Hell Is Other Actors: Sad to say, the Rep Studio's Circle Mirror Transformation has no exit

Hey, who wants to watch five stereotypical white people play amateur psychiatrist to each other under the guise of a creative dramatics class at a community center? Rest assured, they all actualize someone's personal/spiritual breakthrough, because they're actors, and actors are magical creatures, like E.T., or sit-com grandparents. If you raised your hand, chances are you're involved in the theater community (or you really love self-help books). If you didn't, well — boy, are you in for a slow night.

Annie Baker's Circle Mirror Transformation is as advertised. Four residents of Shirley, Vermont, take a creative drama class at the community center (nicely realized by set designer Jack Magaw) and fall in love with one another, fall out of love, share a dark secret and experience an epiphany through the mystical rituals of lying in a circle on the floor and counting to ten, role-playing as each other and, uh, performing a scene in which the only lines uttered are "ak-mak" and "goulash."

Our class includes Theresa (Kate Middleton), a New York actress who has fled the meanness of the city and a domineering boyfriend; Lauren (Charlotte Mae Jusino), a sullen sixteen-year-old with a fractious home life; Schultz (Danny McCarthy), your stock "regular guy" carpenter who's taking the class to assuage the loneliness of his recent divorce; James (John Ottavino), the aging hippie who runs the community center; and James' wife, Marty (Lynne Wintersteller), the organic yoga-and-granola acting instructor.

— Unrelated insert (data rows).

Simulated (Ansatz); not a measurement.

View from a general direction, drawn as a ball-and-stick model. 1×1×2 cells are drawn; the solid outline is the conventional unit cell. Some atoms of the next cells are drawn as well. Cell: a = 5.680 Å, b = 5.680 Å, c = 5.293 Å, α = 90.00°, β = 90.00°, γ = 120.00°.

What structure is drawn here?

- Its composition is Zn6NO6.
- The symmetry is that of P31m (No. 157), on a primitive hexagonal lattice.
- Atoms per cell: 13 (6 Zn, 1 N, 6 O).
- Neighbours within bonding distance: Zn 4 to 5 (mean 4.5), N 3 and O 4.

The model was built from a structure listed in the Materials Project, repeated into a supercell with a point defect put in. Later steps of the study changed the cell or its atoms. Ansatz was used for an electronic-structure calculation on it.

For the record, I do believe that theater is a transformative experience. A story well told by the actor/director matrix is an incantation that removes you from this world for the length of the play. Circle Mirror Transformation doesn't do this, because the structure of the play constantly bumps you in the face and reminds you you're watching a play. Scenes of actual characterization and storytelling, such as Theresa and Schultz's nascent romance, begin to draw you in, but then the lights go out and when they come back up, we're watching the group play improvisational tag for five long minutes.

McCarthy and Jusino get the most out of those too-brief moments of real acting in this Stuart Carden-directed production, which opens the Rep's Studio Theatre series. As Schultz, McCarthy delivers his observations with hammer-like bluntness, getting laughs from his awkward and understated flirting and the casual way he barrels through life. Lauren's stubborn refusal to accept that Marty's exercises in listening and "being present" have anything to do with acting is evinced through dragging feet, eye rolls and exasperated sighs — the standard teenage arsenal, each weapon skillfully deployed. Late in the class, she finally blurts out, "Will we do any real acting? Like, in a play?" Marty assures her that "we are acting."

No, you're practicing, and only true diehards want to watch anyone practice their craft. If you're a fan of batting practice, pianists running scales for 90 minutes or, heaven help you, any variation of the "When I go to California, I'm bringing BLANK" game, you're in for a real treat.